Blegh

Jun. 16th, 2009 08:32 pm
dragonimp: (One of those days)
[personal profile] dragonimp
Writing has ... not been happening, the last several days. Work has been crazy busy with the summer reading game starting, but I was off Sunday and today and just .. haven't been able to write. I got a little done on Sunday, but nowhere near what I wanted. It's not that I don't know what's going to happen, the plot actually resolved itself fairly well Sunday, but when I sit down to write everything that tries to come out is flat and clunky. Like I've regressed back to high school or something.

I read over some of my fics and parts of them read like a tennis shoe in the dryer. And I think, why didn't anyone tell me this was awkward? Then I remember that most people are afraid to leave negative comments. And I start thinking that everyone's just being nice and is too polite (or scared) to tell me it sucks. And, oh yeah, did I mention I've kinda been in one of my "the internet fucking SUCKS" moods lately?

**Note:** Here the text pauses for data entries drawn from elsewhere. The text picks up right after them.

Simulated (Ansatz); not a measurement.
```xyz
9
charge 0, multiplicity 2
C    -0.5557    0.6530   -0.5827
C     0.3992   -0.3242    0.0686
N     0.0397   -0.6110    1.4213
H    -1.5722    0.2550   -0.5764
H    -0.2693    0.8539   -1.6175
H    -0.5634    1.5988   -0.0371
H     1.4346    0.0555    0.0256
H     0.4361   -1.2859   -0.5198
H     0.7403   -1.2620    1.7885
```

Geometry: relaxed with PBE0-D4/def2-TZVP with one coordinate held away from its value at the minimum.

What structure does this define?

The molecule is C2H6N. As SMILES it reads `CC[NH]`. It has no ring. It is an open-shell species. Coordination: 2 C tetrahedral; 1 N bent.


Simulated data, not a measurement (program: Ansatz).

Really, though, I think I've been worn out from work and either allergies or a mild cold/flu (probably allergies), which hasn't been the best for my mood OR any sort of thinking.

I did get a tiny bit of painting done today, so it wasn't all wasted. I really should wash my watercolor palette, though, it's running out of clean places to mix colors. And now my wrist hurts.

Date: 2009-06-17 09:35 pm (UTC)
From: [identity profile] dragonimp.livejournal.com
The irony is, I want to write. I've had rough times where I've felt obligated but actually wanted to be working on something else, but this isn't really that. This part just .. isn't coming well. Being tired probably has a lot to do with it.

Yeah, I don't really give concrits very often for much the same reasons, which, as I stated in a recent post, is a bit hypocritical of me. But fear of author reaction is a big reason, too c_c;. I don't really expect crits, I'm just aware that flaws aren't likely to be pointed out.

Rainjoy offered to beta the charity fic for me, but otherwise, I appear to be functionally betaless. Seaweed_fma had offered, but I tried contacting her a couple times and haven't heard back.